Code § 19.2-306(A) permits a trial court to revoke a suspended sentence for any cause occurring "at any time within the probation period, or within the period of suspension fixed by the court." Nonetheless, "if neither period was fixed, the court may revoke a suspended sentence for any 'cause the court deems sufficient that occurred within the maximum period for which the defendant might originally have been sentenced to be imprisoned.'" Cilwa, 298 Va. at 268 (quoting Code § 19.2-306(A)).

Applying the second portion of Code § 19.2-306(A), the trial court's order sentencing Reese for grand larceny in 2013 "did not 'fix' a period of suspension or a specific period of probation." Burnham v. Commonwealth, 298 Va. 109, 115 (2019). The period of probation was "indeterminate." Thus, "[a]pplying Code § 19.2-306(A) according to its plain language," id., the trial court retained the statutory authority to revoke Reese's suspended sentence for any cause deemed sufficient that occurred within the maximum period of 20 years to which he could have been sentenced and imprisoned pursuant to Code § 18.2-95, the code section under which he formerly pled guilty.

The trial court found Reese in violation of his probation for the first time in 2017, well within 20 years of the 2013 sentencing order. The trial court again imposed indefinite probation. The trial court found Reese in violation of his probation again in 2019, and, in the instant appeal, 2022. The trial court imposed an indefinite period of supervised probation in both of the revocation proceedings in 2017 and 2019 for an indeterminate period up to 20 years. Each of the revocation proceedings occurred within 20 years of the revocation immediately preceding it.

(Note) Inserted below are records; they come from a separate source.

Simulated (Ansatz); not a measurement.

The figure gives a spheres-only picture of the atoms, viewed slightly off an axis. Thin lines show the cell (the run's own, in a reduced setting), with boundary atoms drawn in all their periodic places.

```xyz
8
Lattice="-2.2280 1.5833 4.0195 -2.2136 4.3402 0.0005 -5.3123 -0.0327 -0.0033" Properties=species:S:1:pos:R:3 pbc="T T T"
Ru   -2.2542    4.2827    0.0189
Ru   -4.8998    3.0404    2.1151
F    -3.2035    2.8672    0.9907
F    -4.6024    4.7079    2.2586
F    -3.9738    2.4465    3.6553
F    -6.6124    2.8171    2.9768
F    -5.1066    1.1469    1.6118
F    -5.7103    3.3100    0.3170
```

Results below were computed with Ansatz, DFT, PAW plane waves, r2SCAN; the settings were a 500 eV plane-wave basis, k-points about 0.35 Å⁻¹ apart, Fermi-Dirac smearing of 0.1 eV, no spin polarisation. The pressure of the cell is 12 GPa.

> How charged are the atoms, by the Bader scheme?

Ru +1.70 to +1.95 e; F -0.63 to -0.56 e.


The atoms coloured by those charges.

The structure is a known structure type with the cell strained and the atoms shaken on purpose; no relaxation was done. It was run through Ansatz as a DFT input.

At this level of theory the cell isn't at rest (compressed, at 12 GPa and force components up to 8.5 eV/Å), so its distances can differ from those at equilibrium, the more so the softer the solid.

Importantly, the statutory scheme prior to the 2021 amendments allowed for a trial court to: (1) order supervised probation for an indeterminate period up to the maximum length of time for which a defendant may have been sentenced; (2) upon a subsequent probation violation, extend that term of supervised probation, again up to the maximum length of time for which a defendant may have been sentenced; and (3) calculate the period of suspension from the date of the subsequent revocation, not the initial sentencing. "We have previously recognized a trial court's authority to extend a defendant's suspension period after entering a sentencing order." Wright v. Commonwealth, 32 Va.App. 148, 151 (2000); see also Dunham v. Commonwealth, 59 Va.App. 634, 639 n.2, aff'd, 284 Va. 511 (2012). In Briggs v. Commonwealth, 21 Va.App. 338 (1995), the trial court entered a January 13, 1982 conviction order that suspended imposition of the defendant's sentence for an unspecified period of time. Because the crime for which the defendant had been convicted carried a maximum sentence of ten years, the suspension period would have expired on January 13, 1992. See id. at 341-42. On November 10, 1983, the trial court in Briggs revoked the suspended sentence and sentenced the defendant to ten years in prison with five years suspended for an unspecified period of time. Id. at 343. In July 1994, the trial court conducted another revocation proceeding, upon evidence that defendant had committed another crime and probation violations in May and October of 1993. Id. The defendant argued that the court lacked jurisdiction, contending that "because the trial court provided no specific period of suspension in either the January 13, 1982 or November 10, 1983 orders, the statutory period of suspension under Code § 19.2-306 ran from the date of the first order." Id. at 341. This Court rejected this contention and concluded:

[T]he trial court had the power, pursuant to Code § 19.2-306, to revoke the original suspended sentence at any time until January 13, 1992. The trial court revoked the suspended sentence on November 10, 1983 and imposed the sentence that originally could have been imposed on January 13, 1982. All of the trial court's actions followed the statutory directives of Code § 19.2-306, and no case law or statutory authority restricts the trial court's actions in this case.
Id. at 344.

As in Briggs, the trial court's actions revoking Reese's suspended sentence in 2017 and 2019 followed the statutory directives of Code § 19.2-306. Notwithstanding the fact that Code § 19.2-303 was amended in 2021 to limit the imposition of an active period of probation to five years, the amendment did not affect the trial court's active jurisdiction to adjudicate the alleged probation violation, as each order was entered lawfully, pursuant to the law governing at the time. The trial court therefore possessed both subject matter jurisdiction over Reese's revocation in 2022 and had the authority-i.e., the active jurisdiction-under Code § 19.2-306 to find him in violation of his probation, revoke his suspended sentence, and order him to serve a portion of it. We thus reject Reese's claim that the trial court erred in denying his motion to dismiss on jurisdictional grounds. See Wright, 32 Va.App. at 150-51 (rejecting the argument that the initial period of suspension contained in the original sentencing order was "final twenty-one days after entry" pursuant to Rule 1:1, and ultimately holding that: (1) a trial court may alter and subsequently "extend" the period of suspension beyond the initial suspension period contained in the original sentencing order, and (2) such an extension does not implicate a trial court's jurisdiction to adjudicate any matters related to that period of suspension in the future); see also Mohamed v. Commonwealth, 56 Va.App. 95, 100 (2010) (acknowledging that circuit courts have subject matter jurisdiction over criminal matters, and further that "[a] circuit court's jurisdiction to revoke a convict's probation and suspension of sentence is part of [the] criminal process" (quoting Green, 263 Va. at 194)). Here, the 2019 revocation order placing Reese on supervised probation for an "indeterminate period"-which we construe to mean an indeterminate period up to 20 years, as permitted by the statute in effect at the time-was a lawful imposition of the trial court's sentencing authority.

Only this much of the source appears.